Wednesday, August 31, 2011
Baby Palins: Feminism, Republican Style
The eye-catching name of Regis Giles (see her photo above) first came to my attention via an article in Elle magazine. Called "The Best and the Rightist" by Nina Burleigh, it delineates a new, up-and-coming, voting demographic of conservative women, ages 18 to 35--in her article Burleigh refers to them as "Baby Palins"--who deride liberal-style feminism and have a real passion for guns. Regis Giles is 20 years old, owns a spear and a CZ 550 rifle, and already has acquired an impressive kill sheet: one white-tail deer, one black buck, one giant bear, one antelope, a behemoth buffalo, and the wild boar she regularly spears on the shores of Florida's Lake Okeechobee. In large part because of her extraordinary hunting prowess, Giles has emerged as the new face of conservative womanhood: "thousands of young women in cocktail dresses who profess their love for guns, low taxes, and red meat."

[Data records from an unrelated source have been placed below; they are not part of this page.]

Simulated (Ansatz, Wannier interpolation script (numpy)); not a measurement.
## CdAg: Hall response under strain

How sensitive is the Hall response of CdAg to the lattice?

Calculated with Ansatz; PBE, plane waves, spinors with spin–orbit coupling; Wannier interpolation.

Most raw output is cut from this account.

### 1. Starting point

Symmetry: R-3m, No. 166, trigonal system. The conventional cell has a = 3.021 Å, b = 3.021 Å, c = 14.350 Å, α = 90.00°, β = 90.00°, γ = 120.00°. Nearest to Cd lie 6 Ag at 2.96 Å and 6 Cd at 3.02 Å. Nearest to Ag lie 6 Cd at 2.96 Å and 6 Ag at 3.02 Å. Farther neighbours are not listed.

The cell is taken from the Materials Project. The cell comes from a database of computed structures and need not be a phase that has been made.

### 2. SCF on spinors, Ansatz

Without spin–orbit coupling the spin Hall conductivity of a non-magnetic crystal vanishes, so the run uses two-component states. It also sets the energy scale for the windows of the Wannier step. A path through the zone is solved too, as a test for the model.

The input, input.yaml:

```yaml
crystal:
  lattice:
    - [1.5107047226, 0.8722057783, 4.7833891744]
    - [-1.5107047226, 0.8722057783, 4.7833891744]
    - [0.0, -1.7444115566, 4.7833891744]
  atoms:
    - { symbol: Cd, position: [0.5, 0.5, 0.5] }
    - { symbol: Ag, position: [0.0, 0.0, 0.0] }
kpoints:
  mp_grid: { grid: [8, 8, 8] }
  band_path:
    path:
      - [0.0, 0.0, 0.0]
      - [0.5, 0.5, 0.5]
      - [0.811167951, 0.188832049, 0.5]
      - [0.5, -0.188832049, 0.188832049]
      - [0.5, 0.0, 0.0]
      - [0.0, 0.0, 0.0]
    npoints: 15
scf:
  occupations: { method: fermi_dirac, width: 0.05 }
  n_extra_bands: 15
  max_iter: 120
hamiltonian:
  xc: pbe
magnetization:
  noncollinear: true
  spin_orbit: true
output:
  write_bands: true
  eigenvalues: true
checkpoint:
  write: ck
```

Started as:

Many of these women were to be seen at the recent Conservative Political Action Committee Conference [CPAC], an annual gathering of 10,000 political activists, more than half of whom are college-age, and nearly all of whom are white. Giles was there and made a provocative speech in her distinctive nasal drawl. "I'm sick and tired of seeing defenseless girls being abducted in broad daylight. My company stands for those girls who've decided to arm themselves with a gun that will pump lead into an attacker at 1,200 feet per second." No kidding! Talking this way at conferences causes her audience to stomp, whistle, and cheer, and she usually, effortlessly, brings the house down.
Regis Giles claims to be at her happiest when she's hunting. "I'm driven to hunt by the love of the sport, the thrill of the kill--hunting rejuvenates my soul. It's an awesome experience," she states. But she isn't a Palin clone, having been trained since the age of 9 to hunt by her father, Doug Giles, a conservative radio talk-show host and pastor of his own "clash church," long before Palin ever emerged on the scene. And she frequently donates her kill to a local homeless shelter, where the meat is fed to the needy. This young, Republican, female political activist may look like she just stepped out of a pre-Raphaelite painting, but rest assured, she does not spend her time decorating with crepe paper or building miniature windmills.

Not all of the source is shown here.